This is what the USCG says on the subject:
Quote:
Radio Watchkeeping Regulations
In general, any vessel equipped with a VHF marine radiotelephone (whether voluntarily or required to) must maintain a watch on channel 16 (156.800 MHz) whenever the radiotelephone is not being used to communicate.

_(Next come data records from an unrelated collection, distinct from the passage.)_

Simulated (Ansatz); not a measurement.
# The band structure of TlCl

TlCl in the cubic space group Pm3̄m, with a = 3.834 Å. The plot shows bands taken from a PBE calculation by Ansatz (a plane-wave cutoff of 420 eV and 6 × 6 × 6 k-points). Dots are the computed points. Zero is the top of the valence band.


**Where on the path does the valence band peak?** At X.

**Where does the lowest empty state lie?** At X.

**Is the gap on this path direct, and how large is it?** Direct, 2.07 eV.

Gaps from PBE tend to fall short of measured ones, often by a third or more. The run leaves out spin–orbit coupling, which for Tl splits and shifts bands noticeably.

Source: FCC 47 CFR 80.148, 80.310, NTIA Manual 8.2.29.6.c(2)(e), ITU RR 31.17, 33.18, AP13 25.2
In addition, every power-driven vessel of 20 meters or over in length or of 100 tons and upwards carrying one or more passengers for hire, or a towing vessel of 26 feet or over in length, as well, as every dredge and floating plant operating near a channel or fairway, must also maintain a watch on channel 13 (156.650 MHz) --channel 67 (156.375 MHz) if operating on the lower Mississippi River-- ; while navigating on U.S. waters (which include the territorial sea, internal waters that are subject to tidal influence, and, those not subject to tidal influence but that are used or are determined to be capable of being used for substantial interstate or foreign commerce). Sequential monitoring techniques (scanners) alone cannot be used to meet this requirement; two radios (including portable radios, i.e. handhelds) or one radio with two receivers, are required. These vessels must also maintain a watch on the designated Vessel Traffic Service (VTS) frequency, in lieu of maintaining watch on channel 16, while transiting within a VTS area. See 33 CFR 2.36, 26, and 161; 47 CFR 80.148, 80.308-309; NTIA: NTIA Manual Chapter 8.2.29.7.